The IRS issued final regulations on Sec. 162(m) which were originally proposed in December 2019.
Sec. 162(m) was amended in 2017 by the Tax Cuts and Jobs Act and changed the definition of covered employees, broadened which publicly held corporations are subject to the law, and eliminated the exception from the $1 million limit for compensation payable as qualified performance-based compensation and on a commission basis.
The amendments generally apply to tax years beginning after Dec. 31, 2017, but they do not apply to compensation paid under a written binding contract that was in effect on Nov. 2, 2017 and was not modified after that. KPMG has put together a
useful rundown of the finalized regulations.
Although many of the changes are less relevant to the Center’s purview, there were several changes we would highlight:
- Clawbacks. The regs clarify that the clawback provision does not affect the determination of compensation that the company has a written contract to pay, regardless of whether a clawback is actually exercised.

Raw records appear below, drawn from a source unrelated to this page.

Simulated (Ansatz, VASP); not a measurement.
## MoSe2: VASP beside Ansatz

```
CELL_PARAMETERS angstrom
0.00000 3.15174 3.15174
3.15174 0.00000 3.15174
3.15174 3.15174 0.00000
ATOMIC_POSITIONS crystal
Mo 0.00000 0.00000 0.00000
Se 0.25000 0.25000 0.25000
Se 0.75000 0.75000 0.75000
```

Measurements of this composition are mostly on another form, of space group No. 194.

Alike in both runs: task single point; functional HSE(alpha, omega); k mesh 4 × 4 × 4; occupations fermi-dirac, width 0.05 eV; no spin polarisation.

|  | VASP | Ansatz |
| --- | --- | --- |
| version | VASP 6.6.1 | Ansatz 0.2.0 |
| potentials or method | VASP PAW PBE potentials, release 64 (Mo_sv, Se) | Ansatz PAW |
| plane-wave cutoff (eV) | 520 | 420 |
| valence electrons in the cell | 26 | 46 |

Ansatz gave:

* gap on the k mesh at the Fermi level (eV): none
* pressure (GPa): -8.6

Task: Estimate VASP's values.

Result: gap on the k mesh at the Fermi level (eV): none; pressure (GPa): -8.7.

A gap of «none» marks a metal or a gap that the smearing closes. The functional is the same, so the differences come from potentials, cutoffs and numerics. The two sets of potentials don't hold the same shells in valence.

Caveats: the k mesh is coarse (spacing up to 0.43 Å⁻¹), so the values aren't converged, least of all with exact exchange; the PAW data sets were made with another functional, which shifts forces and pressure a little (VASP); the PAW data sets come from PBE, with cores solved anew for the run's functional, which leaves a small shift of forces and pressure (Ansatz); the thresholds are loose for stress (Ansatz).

- Grandfathering. If the company extends the exercise period of a grandfathered option, this will not adversely affect grandfather treatment.
- Compensation. Compensation means the aggregate amount allowable as a deduction for the tax year for remuneration for services performed by a covered employee whether or not the services were performed during the tax year.
- Private Companies that Become Public. If a company went public on or before December 20, 2019, it generally may rely on the original transition relief.